Not just the perf, but what did they take out, power draw, etc.
Be interesting to see areal density too.
Apparently there will be only a small number of LP cores. [Purpose: to host background tasks in idle situations/ connected standby maybe — not to prop up Cinebench. ;-) ] Thus, areal density, while not unimportant, may not be a central design goal. For Zen 5LP, that is.

Given Bergamo was only a 1.33x increase in cores over Genoa and the Zen5 successor is supposed to be more like 1.5x there must be a significant difference in layout there too.
Genoa and Bergamo still have some spare room under the lid. (According to published photos, not that I'd delidded one myself.) I guess the new IOD for Turin and Turin-Dense could be a more slender rectangle than Genoa's and Bergamo's IOD, for some more "shore line" to area ratio. Both for putting the additionally needed GMI links on the chip and to facilitate their routing on the package.

The 96 core Threadripper 7995WX however is very crowded under the hood. But whether there will be a direct Zen 5 based successor to this one remains to be seen anyway.

I have 352 Genoa cores myself.
On a single socket?
4x 64c/128t and 1x 96c/192t according to Mark's signature. All 1P I think.

Are you able to utilize them properly or do you need to resort to putting your workloads in VMs for better core occupancy?
In Distributed Computing, we often run n instances of single-threaded processes. This scales without problem to so many threads (on Linux; I am not up to date with Windows). Sometimes we run fewer instances of multi-threaded processes. With some of such applications, performance suffers a lot if threads of one such process end up running on different CCXs. That has been an issue with Zen 1...4 and obviously will remain with Zen 5. Hard to say what will happen with Zen 6 with its substantially changed SOCs. (Or Strix Halo already, in fact.) The problem is two-fold: Inter-thread shared data gets onto more caches than strictly needed, and inter-thread communications beyond CCX boundaries is slow and energy costly. But we don't need VMs or even containers to solve this; we can do this with helper tools, or in case of EPYCs can use a BIOS option which (ab)uses NUMA hints to coerce NUMA aware operating system into cache-aware thread scheduling. (Neither Windows' nor Linux's kernel implement a cache-aware scheduling policy. The kernel developers probably have their reasons to leave this to userspace to handle.)

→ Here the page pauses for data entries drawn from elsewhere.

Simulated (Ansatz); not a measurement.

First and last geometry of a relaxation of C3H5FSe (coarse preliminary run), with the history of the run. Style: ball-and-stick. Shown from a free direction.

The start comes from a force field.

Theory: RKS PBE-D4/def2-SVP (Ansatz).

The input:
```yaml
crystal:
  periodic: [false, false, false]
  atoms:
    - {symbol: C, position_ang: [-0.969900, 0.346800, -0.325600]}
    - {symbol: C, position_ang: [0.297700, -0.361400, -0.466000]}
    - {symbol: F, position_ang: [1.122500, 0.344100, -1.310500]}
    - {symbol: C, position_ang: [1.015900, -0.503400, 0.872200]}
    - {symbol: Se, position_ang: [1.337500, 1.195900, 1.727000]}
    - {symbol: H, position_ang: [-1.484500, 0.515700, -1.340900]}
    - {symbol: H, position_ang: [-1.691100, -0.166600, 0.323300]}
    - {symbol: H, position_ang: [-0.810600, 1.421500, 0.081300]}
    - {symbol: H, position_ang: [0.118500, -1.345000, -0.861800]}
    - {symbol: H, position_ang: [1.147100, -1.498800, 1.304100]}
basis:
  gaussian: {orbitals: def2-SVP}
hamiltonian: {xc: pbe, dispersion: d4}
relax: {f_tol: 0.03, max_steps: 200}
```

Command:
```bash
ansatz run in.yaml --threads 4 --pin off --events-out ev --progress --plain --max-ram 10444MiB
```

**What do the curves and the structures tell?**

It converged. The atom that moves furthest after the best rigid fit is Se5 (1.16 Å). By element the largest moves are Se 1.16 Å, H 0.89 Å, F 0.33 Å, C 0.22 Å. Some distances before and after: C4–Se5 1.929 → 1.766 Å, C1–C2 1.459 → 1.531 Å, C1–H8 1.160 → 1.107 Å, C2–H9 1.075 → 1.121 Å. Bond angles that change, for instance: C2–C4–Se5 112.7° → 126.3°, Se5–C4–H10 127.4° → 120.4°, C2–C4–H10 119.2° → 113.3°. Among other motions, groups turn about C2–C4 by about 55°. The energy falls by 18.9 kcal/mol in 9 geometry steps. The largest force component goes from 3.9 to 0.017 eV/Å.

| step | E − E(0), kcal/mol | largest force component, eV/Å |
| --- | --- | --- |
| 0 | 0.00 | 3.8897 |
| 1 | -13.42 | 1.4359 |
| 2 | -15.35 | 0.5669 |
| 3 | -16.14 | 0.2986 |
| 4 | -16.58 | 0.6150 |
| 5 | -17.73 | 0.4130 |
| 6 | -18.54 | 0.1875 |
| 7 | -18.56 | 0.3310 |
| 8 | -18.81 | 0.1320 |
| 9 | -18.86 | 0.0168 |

EDIT: CPUs with unified last level cache would remove this inconvenience. But the price to pay would be higher latency of the last level cache, and higher chip manufacturing costs.

EDIT 2,
Some distributed computing enthusiasts do have Intel p+e CPUs, but even though an e core performs roughly similar to one p HT thread, these CPUs are still [...troublesome...]
Not sure if the Win11 scheduler has been improved but Linux is supposedly better at dealing with hybrid cores: https://www.phoronix.com/news/Linux-6.5-Intel-Hybrid-Sched
When Inte'ls offer was 8c/16t + 8c/8t, even with scheduling like that (regardless if implemented in kernelspace or userspace), you are left with a large asymmetry. It is now better with 8c/16t + 16c/16t at the top end, but still not symmetric.
As an aside, recall how Intel solved this in their LGA1700 Xeon line: ark.intel.com (Though this line is not targeted to compute servers.)